Source code for the ICCV-2019 paper "Co-segmentation Inspired Attention Networks for Video-based Person Re-identification". Our paper can be found here.
Our work attempts to tackle some of the challenges in Video-based Person re-identification (Re-ID) such as Background clutter, Misalignment error and partial occlusion by means of an co-segmentation inspired approach. The intention is to attend to the task-dependent common portions of the images (i.e., video frames of a person) that may aid the network in better focusing on most relevant features. This repository contains code for Co-segmentation inspired Re-ID architecture, “Co-segmentation Activation Module (COSAM)". Co-segmentation masks are “Interpretable” and helps to understand how and where the network attends to when creating a description about the person.
The source code is built upon the github repositories Video-Person-ReID (from jiyanggao) and deep-person-reid (from KaiyangZhou). Mainly, the data-loading, data-sampling and training part are borrowed from their repository. The strong baseline performances are based on the models from the codebase Video-Person-ReID. Check out their papers Revisiting Temporal Modeling for Video-based Person ReID (Gao et al.,), OSNet (Zhou et al., ICCV 2019).
We would like to thank jiyanggao and KaiyangZhou for their generous contribution to release the code to the community.
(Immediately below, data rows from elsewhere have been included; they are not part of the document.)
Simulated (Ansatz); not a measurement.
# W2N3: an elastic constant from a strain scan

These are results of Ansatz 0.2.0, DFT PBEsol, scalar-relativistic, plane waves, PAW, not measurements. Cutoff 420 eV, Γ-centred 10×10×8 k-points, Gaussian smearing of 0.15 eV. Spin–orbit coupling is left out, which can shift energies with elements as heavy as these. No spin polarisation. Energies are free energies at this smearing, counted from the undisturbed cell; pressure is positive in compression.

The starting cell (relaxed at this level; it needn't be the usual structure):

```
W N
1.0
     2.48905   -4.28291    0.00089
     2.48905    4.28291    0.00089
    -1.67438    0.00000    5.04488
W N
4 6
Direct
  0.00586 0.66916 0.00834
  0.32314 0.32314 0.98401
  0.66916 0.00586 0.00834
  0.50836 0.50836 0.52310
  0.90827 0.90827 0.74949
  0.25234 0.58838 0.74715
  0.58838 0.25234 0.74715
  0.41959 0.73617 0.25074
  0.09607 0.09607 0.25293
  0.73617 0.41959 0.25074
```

Dataset preparation instructions can be found in the repositories Video-Person-ReID and deep-person-reid. For completeness, I have compiled the dataset instructions here.
python main_video_person_reid.py -a resnet50_cosam45_tp -d <dataset> --gpu-devices <gpu_index>
<dataset>
can be mars
or dukemtmcvidreid
python main_video_person_reid.py -a resnet50_cosam45_tp -d <dataset> --gpu-devices <gpu_index> --evaluate --pretrained-model <model_path>